Before we take a deeper look at data lakehouse solutions, let’s take a step back and start from the very beginning. It wasn’t long ago when data lakes (sometimes also called data hubs) were considered an emerging, bleeding-edge approach to collecting and managing semi-structured and unstructured data. Today, data lakes are in the mainstream, with 58% adoption per a recent 451 Research survey.
Why the rapid rise in popularity? Because although data lakes were originally premised on relatively crude data processing with MapReduce, that vision evolved over time as distributed SQL query engines like Apache Hive, Apache Impala, or Presto appeared to help you get interactive analytics out of your data lake engine via interactive SQL queries. There was even talk (gasp!) of data lakes replacing data warehouses.
Interactive Analytics: Promises Made, but Not Kept
The intricacies of interactive analytics are highly complicated and sophisticated. However, the core purpose of this concept — i.e. the answer to the fundamental question “what is interactive analytics?” — is that it must rapidly scrutinize, analyze, organize, and ultimately transform an enormous volume of raw information into reliable, actionable business intelligence. It must turn noise into substance. Well, it didn’t work out that way.

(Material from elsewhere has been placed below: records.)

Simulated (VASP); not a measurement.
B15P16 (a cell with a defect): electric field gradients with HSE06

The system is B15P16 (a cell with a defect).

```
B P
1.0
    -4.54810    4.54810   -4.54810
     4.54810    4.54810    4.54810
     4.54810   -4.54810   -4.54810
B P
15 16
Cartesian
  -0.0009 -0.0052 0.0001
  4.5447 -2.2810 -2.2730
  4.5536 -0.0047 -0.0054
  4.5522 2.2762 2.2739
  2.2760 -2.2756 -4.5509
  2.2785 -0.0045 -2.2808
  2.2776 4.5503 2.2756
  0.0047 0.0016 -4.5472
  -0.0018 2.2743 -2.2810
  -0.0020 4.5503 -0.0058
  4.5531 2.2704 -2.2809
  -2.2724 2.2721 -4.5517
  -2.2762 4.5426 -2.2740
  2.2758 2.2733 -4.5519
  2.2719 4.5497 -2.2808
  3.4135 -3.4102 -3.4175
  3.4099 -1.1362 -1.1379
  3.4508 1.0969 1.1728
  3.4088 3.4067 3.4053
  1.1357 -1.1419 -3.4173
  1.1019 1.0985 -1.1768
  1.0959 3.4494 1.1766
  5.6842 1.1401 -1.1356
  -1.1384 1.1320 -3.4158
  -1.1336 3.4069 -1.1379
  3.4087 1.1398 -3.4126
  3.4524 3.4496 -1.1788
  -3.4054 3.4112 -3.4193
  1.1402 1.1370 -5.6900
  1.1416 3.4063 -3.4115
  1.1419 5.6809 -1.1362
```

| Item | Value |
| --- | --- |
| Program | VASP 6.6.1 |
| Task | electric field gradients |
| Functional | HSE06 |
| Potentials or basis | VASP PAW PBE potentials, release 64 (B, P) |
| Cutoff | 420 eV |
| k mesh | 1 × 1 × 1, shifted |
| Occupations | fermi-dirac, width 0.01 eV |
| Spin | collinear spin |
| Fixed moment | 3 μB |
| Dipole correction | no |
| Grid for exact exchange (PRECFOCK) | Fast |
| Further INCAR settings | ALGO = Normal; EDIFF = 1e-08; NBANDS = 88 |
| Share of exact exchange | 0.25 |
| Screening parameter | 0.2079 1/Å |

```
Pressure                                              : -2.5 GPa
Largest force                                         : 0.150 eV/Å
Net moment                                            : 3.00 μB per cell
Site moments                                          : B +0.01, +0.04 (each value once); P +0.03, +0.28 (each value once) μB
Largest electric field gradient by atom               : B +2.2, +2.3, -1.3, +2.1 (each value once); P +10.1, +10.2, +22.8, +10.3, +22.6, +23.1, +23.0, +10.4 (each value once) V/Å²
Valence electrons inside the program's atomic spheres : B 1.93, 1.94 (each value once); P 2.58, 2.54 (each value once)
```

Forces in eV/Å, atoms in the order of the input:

Today, plentiful research confirmed by Yellowbrick customers tells us that data lake solutions are endlessly frustrating because they only deliver on half their promise: While on-premises HDFS and cloud object stores are great options for low-cost storage, a data lake engine fails to meet enterprise needs for ad hoc, interactive queries for more than a relatively small number of concurrent users. That’s why we’re seeing new patterns like the “data lakehouse” emerge, with the objective of bringing data warehouse-level query latency and concurrency to data lakes.
What is a Data Lakehouse?
In essence, a data lakehouse is a solution that combines the management features and tools of a data warehouse (which are needed to implement governance and schema), with the flexible, low-cost storage of unstructured data of a data lake. In this sense, we could answer the question “what is a data lakehouse?” by saying that it represents a re-imagination and evolution of conventional data warehouses, which have been around for several decades.
Augmenting Data Lakehouse Architecture with Rich Workload Management
Across the industry, though, we don’t all agree on how to bring those attributes to data lakes. At Yellowbrick, we don’t think customers are well served by caching strategies that try to simulate data warehouse performance but that fall down under the pressure of mixed workloads and high concurrency. Instead, we believe the right answer is to augment your data lakehouse architecture with a modern, real-time SQL data warehouse with rich workload management capabilities, that makes ingestion from HDFS and cloud object stores agile and easy, that has an efficient storage and access format for analyzing structured data, and that’s battle-tested for superb price/performance at scale on real-time and at-rest data. The answer is not to build on solutions that are known to add more cost and complexity for customers; the industry tried that in the past with Hadoop, and we know how that story ends.
Breaking the Limitations
Sounds like a simple goal, but the reality is that current options for reaching it are as problematic as running queries on a data lake engine: Legacy approaches are too inflexible for semi- and unstructured data and expensive to own and scale, while cloud-only options have poor or unpredictable price/performance for large-scale data or concurrency needs (and fail to provide an on-premises option for geo-location or other requirements).
To solve that problem, Yellowbrick has invested years of R&D in an MPP data warehouse designed from the ground up to take advantage of optimized instances for ad hoc, interactive analytics at any scale. Yellowbrick Data Warehouse is a hybrid row- and column-oriented implementation, offering the scan throughput of column stores along with real-time, row-by-row ingestion of data via Apache Kafka (millions of rows/sec). With this approach, streaming data can be ingested and queried alongside at-rest data immediately, with no partitions, manual indexes, query tuning, or other optimizations needed—it just works!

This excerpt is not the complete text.